By Barbara Knitter,
Quest/AVID teacher at Thomas Russell Middle School
Eight years ago, Thomas Russell Middle School started a recycling program. It was a tough beginning because not many people were interested in recycling. Back then, when you looked in a recycling bin or garbage can, they looked identical - both had garbage and recyclables.
Our recycling bins were not well marked, so the following year we applied for a grant through Allied Waste (now Republic Services) to purchase bins for our school. We bought large blue bins with circles in the white lids. We spray painted “Bottles and Cans Only” on the lids and bins. We saw a small improvement in our recycling efforts, but it was still disgusting to clean out the bins. So we began the educational part of our program. My students in Quest and AVID researched why we should recycle and what happens if we don’t and here is what we discovered.
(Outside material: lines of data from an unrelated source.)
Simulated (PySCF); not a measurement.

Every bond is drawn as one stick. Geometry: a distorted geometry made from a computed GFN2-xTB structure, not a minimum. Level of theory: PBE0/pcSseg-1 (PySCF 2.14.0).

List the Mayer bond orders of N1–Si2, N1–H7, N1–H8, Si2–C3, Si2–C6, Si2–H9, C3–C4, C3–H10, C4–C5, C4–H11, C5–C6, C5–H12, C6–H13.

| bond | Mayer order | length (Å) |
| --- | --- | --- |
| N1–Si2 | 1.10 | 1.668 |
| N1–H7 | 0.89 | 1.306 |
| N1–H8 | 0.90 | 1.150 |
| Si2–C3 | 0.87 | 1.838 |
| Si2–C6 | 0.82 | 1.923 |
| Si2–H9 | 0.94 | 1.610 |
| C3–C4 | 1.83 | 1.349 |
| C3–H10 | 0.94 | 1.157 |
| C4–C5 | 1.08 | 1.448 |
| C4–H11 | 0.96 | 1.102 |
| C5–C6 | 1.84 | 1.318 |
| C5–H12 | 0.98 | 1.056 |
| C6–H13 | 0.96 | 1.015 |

If we recycle plastic water bottles, they can be recycled back into bottles again which happens to most of the bottles we recycle on our campus. However, after the third or fourth life as a bottle, the plastic becomes too weak and needs to be shredded. It is then turned into polyester to make backpacks, jackets or other items. It can also be turned into plastic lumber to make benches, picnic tables or of other plastic tools. We found that the same oil used to make plastic bottles is also used to manufacture gasoline for our cars. We learned that aluminum comes from Bauxite and is number 13 on the Periodic Table. Once it goes through the process of becoming aluminum, it never loses its strength and can continuously be recycled back into another aluminum can (It only takes 60 days to do this). Or it can be recycled into parts used to make automobiles or even airplanes.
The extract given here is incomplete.